Central African trade experts identify 379 products they propose should be excluded from Continental Free Trade Area because they are ‘sensitive products’; these include fish, meat, cocoa, poultry, crude palm oil and milk.
But…Underscoring the importance of Boosting Intra-African Trade (BIAT), and congratulating countries of the Central African sub-region on elaborating the BIAT plan of action and constituting a taskforce for following it up, the Deputy Secretary General of the Economic Community of Central African States (ECCAS), in charge of Physical, Economic and Monetary Integration, Ms. Marie Thérèse Chantal Mfoula, reminded member States that rolling out the AfCFTA was the ultimate trophy in sight, hence the need for all countries in the sub-region to ratify its framework agreement.
YAOUNDE, Cameroon, June 26, 2019/APO: Central African countries were recently urged to align their external trade data classification system, with the 2017 World Customs Organization’s Harmonized System (HS17) for clearly identifying products which will be categorized as ‘free,’ ‘sensitive,’ and ‘excluded,’ within the African Continental Free Trade Area (AfCFTA) regime.

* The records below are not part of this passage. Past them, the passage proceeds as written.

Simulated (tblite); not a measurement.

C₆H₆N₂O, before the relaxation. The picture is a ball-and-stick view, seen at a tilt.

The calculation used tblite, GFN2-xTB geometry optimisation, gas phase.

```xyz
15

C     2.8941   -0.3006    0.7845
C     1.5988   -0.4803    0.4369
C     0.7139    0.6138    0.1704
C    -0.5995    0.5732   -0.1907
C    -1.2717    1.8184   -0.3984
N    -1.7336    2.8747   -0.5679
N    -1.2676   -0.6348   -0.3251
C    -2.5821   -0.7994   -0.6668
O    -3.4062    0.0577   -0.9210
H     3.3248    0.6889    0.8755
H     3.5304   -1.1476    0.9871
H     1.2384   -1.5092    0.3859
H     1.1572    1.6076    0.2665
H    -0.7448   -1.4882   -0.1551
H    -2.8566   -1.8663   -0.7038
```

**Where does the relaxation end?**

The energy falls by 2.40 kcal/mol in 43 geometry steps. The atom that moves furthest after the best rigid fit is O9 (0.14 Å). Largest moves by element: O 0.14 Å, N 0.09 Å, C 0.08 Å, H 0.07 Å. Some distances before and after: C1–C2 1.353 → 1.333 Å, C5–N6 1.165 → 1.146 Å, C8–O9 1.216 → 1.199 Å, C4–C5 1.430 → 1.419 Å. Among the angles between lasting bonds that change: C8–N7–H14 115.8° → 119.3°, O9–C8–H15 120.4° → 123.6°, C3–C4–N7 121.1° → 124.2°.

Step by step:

The call was made by experts from the Sub-regional Office for Central Africa of the UN Economic Commission for Africa (ECA), others from the ECCAS General Secretariat and the CEMAC Commission, and representatives from 11 countries that straddle these economic communities, during the first meeting of the Boosting Intra-African Trade (BIAT) Regional Taskforce for Central Africa, held in Douala, Cameroon.
The experts examined and validated a list of 379 products termed sensitive (7% of tradable products as per the HS17), 172 products considered excluded (3% of tradable products) and rest of products termed free (90% of tradable products), to be presented to the next African Continental Free trade Area (AfCFTA) negotiating rounds, as the consensual taxonomy for free and restricted items to be traded in Central Africa.
According to the experts, with the fast-approaching operationalization of the AfCFTA, Central African States, just like countries belonging to other regional economic communities, needed to carefully consider totally shielding certain goods and partially protecting others from free trade as part measures towards maintaining a certain level of stability in fiscal income, food security and the promotion of industrialization.
Examples of excluded goods proposed are meat, fish and cocoa; while some goods considered sensitive include live poultry, crude palm oil and milk.
The meeting noted that the situation is complex for Central Africa, given that many countries in the sub-region have based their inventory of free, sensitive and excluded goods on a template called HS12 (The 2012 World Customs Organization’s Harmonized System) which is no longer in force as per the latest advice of the African Union Ministers of Trade. The trade ministers recommend that product categorization must be based on the template code-named HS17, hinged on their external trade records from 2015 to 2017.
Work is going on in several quarters for updated data on this dossier to be available for review during the technical meetings of the 12th Extraordinary Summit dedicated to the AfCFTA on 7 July 2019 in Niamey, Niger.
Due to tight deadlines, the Douala meeting advised that CEMAC member States (who are also members of ECCAS) having the same tariff regime, to propose a collective list of products while the other countries belonging exclusively to ECCAS, present their bids of product categorization, individually, in the meantime.
While, underscoring the importance of BIAT to facilitate the project of an African common market through seven practical pillars, and congratulating countries of the Central African sub-region on elaborating the BIAT plan of action and constituting a taskforce for following it up, the ECCAS Deputy Secretary General in charge of Physical, Economic and Monetary Integration, Ms. Marie Therese Chantal Mfoula, reminded member States that rolling out the AfCFTA was the ultimate trophy in sight, hence the need for all countries in the sub-region to ratify its framework agreement.